I am a member of the all-party parliamentary group on women and work, which the hon. Member for Chichester (Gillian Keegan) co-chairs. Ironically, I am the secretary of the group. It is one of the most informative and best organised that I have been a member of in my past three years in Parliament. Sadly, I have not been able to attend as frequently as I did at the outset. It has done a fantastic job, complementing the work of the Women and Equalities Committee, illuminating workplace issues that affect women and bringing cross-party consensus to the search for ideas and solutions.

Through my membership of the all-party group I have learned about excellent programmes such as those at Centrica, which has a fantastic female engineering apprenticeship programme, and Royal Bank of Scotland, which does brilliant work on mentoring and female returnships. To my mind, too much intervention of that type happens in isolation. Encouraging as it is, we need more structural intervention to help to address the gender pay gap—and the gender employment gap: women still struggle to get on in traditionally male-dominated sectors. That is why I want more ambitious Government intervention on easily accessible and affordable childcare. I take the point that has been made about the expansion that has taken place already. The Scottish Government currently offer the most ambitious and far-reaching childcare support package in these isles, and that is to be welcomed.

I also want the UK Government to go further to provide greater encouragement and incentive for the take-up of shared parental leave. It was a worthy but, I believe, unfinished policy success of the coalition Government’s time in office. I want more men to be confident about requesting—and to be encouraged to request—shared parental leave. However, that will happen only when there is intervention to that effect, as the hon. Member for Chichester mentioned. The change would help women in competing with men for jobs. Right now, if a man and a woman in their mid-twenties with similar credentials are job candidates and go to an interview panel, there will, sadly, although it will not necessarily be publicly articulated, be an unconscious bias away from the woman, in case she needs maternity leave. If fathers were to take on more responsibility in that area, it would clearly rebalance and equalise the opportunities for women to get on—and help them to be better fathers.

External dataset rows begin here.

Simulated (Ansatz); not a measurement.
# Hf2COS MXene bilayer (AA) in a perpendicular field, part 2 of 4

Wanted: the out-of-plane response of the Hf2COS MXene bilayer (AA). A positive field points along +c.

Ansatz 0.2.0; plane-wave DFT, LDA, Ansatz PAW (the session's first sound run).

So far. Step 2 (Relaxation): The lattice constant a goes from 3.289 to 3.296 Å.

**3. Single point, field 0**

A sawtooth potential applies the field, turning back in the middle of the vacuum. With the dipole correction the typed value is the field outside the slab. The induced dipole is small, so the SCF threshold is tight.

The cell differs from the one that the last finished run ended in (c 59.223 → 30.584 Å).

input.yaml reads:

As someone who is proud to “talk flexible working” with my staff, I want more action from the Government to define what flexible working means. All employees currently have a right to request flexible work, but there is no definition of it. Sometimes that leaves both employer and employee in a difficult position in discussions. Guidelines would help both of them to know where they stand. They would strengthen the position of women and men in securing flexible work, and employers in retaining staff and increasing productivity and morale. We are doing what we can in Scotland to make things more progressive, although we cannot act on all the areas where I would want us to.

I understand the points made by the hon. Member for North West Durham (Laura Pidcock). However, we have lowered the reporting threshold in the requirement on companies to publish their gender pay gap, so it now applies to those with more than 20 employees, rather than 250. We currently have the lowest gap in the UK, at 6.6% compared with 9.1% overall. We want more progress, clearly. I understand the concerns of the hon. Member for Chippenham (Michelle Donelan), but we have led by example in matters of gender balance. We have the first female First Minister in Scotland, who chairs a gender-balanced Cabinet. We are also committed to legislating to ensure gender balance in public sector boardrooms by 2020, and to campaigning for gender balance in the boardrooms of private sector organisations that have signed our business pledge.

We welcome the debate, and understand the positivity of the hon. Member for Redditch, but there is much more that we could and should do to make sure that all of society and the whole economy can benefit from the closing of the gender pay and employment gaps.